Dec 3, 2006

Please stop the world and let me weep


The brunch was called off, got up too late. Spent the entire morning lazying around on the warm sofa watching news and AXN. Kitkat was enjoying her sunbath nearby - stretching, yawning and purring loud.

There's a subtle melancholy in the air, and I know he felt the same way too. We spent the day together, grocery shopping to Auchan, heart to heart talk, mellowed out in couple massage at the spa, dinner at JJ's and more cuddles. But this feeling stayed on ...... forcing the view of a bigger perspective of human interconnectedness.

I'm not looking for consolation, I'm not looking for answers nor hear the right-or-wrong values, I'm not looking for contradiction nor approval. I've always had this question about who we are. Nothing more than accumulated perceptions gained in a lifetime.


"Mom said that "this" and "that" is bad for you" "Uncle X likes to draw. I really like his paintings" "Mom used to tell me stories about grandma how she loved cooking & that she was a forward thinker in her time. Great grandma apparently had the same qualities, she was a progressive thinking lady in her time, landlady of a vast plantation in West Java and a great horseback rider"

"Grandad was a great linguist, self taught in Italian, Japanese, Dutch, English and Latin"


** Today, I am all of those bits and pieces of qualities and perceptions which I thought is ME. Perhaps this will help me to understand myself better - and the rest of the world. I remember a story from my childhood, Hans Christian Anderson collection about The Ugly Duckling, how you grow up thinking you are what the society think you are. Not because of who you really are.

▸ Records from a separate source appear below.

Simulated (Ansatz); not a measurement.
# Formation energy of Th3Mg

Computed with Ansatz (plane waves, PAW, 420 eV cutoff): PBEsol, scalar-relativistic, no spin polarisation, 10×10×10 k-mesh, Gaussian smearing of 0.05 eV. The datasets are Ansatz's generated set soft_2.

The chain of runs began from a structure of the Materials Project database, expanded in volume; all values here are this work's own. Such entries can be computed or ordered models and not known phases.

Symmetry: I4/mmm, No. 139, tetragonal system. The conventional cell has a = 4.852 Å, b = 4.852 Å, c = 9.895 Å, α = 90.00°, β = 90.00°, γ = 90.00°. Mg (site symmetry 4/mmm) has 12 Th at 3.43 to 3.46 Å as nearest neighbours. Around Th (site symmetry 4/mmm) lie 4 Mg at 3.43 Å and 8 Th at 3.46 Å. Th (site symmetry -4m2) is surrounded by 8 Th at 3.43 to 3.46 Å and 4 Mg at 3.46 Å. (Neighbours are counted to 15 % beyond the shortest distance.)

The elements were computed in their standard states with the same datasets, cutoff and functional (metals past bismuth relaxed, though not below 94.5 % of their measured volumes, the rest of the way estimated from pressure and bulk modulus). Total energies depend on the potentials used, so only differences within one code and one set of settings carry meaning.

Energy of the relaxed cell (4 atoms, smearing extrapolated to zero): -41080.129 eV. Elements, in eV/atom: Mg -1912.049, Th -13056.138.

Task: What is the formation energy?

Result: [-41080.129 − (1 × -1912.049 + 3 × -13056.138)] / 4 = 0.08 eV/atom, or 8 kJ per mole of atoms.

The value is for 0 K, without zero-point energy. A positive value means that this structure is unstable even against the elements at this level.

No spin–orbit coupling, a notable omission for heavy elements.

How sad it is to hold on to something that doesn't really exist, that deluding perceptions of who you are. Perhaps we all need some kind of comfort zone to measure ourselves against the harsh perceptions from the society we live in. Constantly struggling to be accepted. Constantly defending the illusive Self, pride, status, feelings...... It's exhausting - and I think it is so unfair that we have never been given the chance to break this away world of perception. It is sad.